It turns out that there’s an easy way to increase the likelihood that people donate their organs in the event of their death: Go from an opt-in system, where the default is that people don’t donate their organs, to an opt-out one, where people have to specify that they don’t want to be donors.

Why is this important for you? Because, chances are, IT often ends up being the “choice architect,” or the source of the choices and defaults, as described by Cass Sunstein in his new book, Choosing Not to Choose: Understanding the Value of Choice. And the choices and defaults that you give your users, whether they’re employees or customers, can make a big difference in how people perceive your organization and use its products and services, he writes.

Keep in mind that people don’t always like making choices, and companies are increasingly looking for ways to simplify the choice-making process for their users, including using defaults. Moreover, once people have made a choice, they don’t always change it, even if it would be better for them if they did. You begin to understand why designing your defaults carefully is so important.

For example, we already know that, faced with a picklist of states, many people will simply select the first one because they don’t want to deal with scrolling down to the correct one (which is why Alabama erroneously ends up with so many people). But since people often need to enter their zip code as well, why not just use the zip code to calculate the state, rather than make people choose it? That’s an intelligent use of defaults.

On the other hand, hypothetically—particularly with smartphones and other devices that have GPS built in—you could automatically populate the address field with information drawn from the GPS, giving users the option to change information if it’s incorrect. Depending on your audience, that may go over well, or they may decide it’s too reminiscent of Big Brother and want nothing further to do with you. (This is a good time to incorporate A/B testing.)

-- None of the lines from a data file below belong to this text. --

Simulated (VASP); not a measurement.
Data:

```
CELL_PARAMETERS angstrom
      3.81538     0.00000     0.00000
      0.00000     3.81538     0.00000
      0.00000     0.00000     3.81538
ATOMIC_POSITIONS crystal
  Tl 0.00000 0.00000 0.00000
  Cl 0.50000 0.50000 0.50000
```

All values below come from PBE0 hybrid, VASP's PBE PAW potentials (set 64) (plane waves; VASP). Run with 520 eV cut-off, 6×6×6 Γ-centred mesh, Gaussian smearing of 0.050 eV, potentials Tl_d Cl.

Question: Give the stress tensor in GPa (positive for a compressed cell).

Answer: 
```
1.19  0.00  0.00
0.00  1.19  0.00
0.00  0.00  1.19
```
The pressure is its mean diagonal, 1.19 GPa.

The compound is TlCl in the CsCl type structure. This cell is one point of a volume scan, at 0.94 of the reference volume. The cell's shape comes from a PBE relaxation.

Alternatively, even if people don’t mind your using their location information to populate these fields, if they find themselves having to correct it too often, they may decide your site is more trouble than it’s worth.

Properly defining defaults is also useful in situations where people might not know all the technical details, or not be able or want to take the time to familiarize themselves with them, Sunstein writes. Examples include when people are setting up their PCs or smartphones for the first time, or choosing various privacy and security settings. Wouldn’t it be better to pick those out ahead of time and let those users who really want something different change them?

(At the same time, we’re also faced with the annoying situation of software such as installers selecting defaults that change things we don’t necessarily want to change, like which browser or search engine we want to use.)

One of the choices Sunstein suggests, in fact, is asking users whether they want to choose options for themselves and or use defaults. And what if they don’t want to choose whether to use defaults? What should the default be in that case? It’s enough to make you dizzy.

The other interesting aspect of the book in the context of IT is how companies can use big data to predict the choices customers might make in the future, and either encourage users to make those choices themselves, or actually go ahead and use the predictions as the default. This offers your company the possibility of new kinds of business.

For example, sites such as Amazon use the purchases you’ve already made to decide what they think you might like in the future. Similarly, for some staples that need to be replenished regularly, Amazon allows you to tell it to automatically place orders for such products.

This doesn’t necessarily mean that you should start defaulting to automatically sending customers new shipments of products, leaving it up to them to tell you to stop if they don’t want it, Sunstein warns. (Though, surprisingly, as many as 32 percent of people he surveyed indicated they wouldn’t mind such a service. And how many of us ended up owing money to Columbia House Records, which operated on this “negative option” model?)

On the other hand, if your customers do regularly buy products from you, they may well appreciate being offered the choice of getting regular shipments—or, if not that, perhaps even just regular reminders that they might need a new shipment. Again, depending on the product, customers may welcome such a nudge, or might find it creepy.

So we won’t just send you the book. You’ll need to choose to buy it yourself.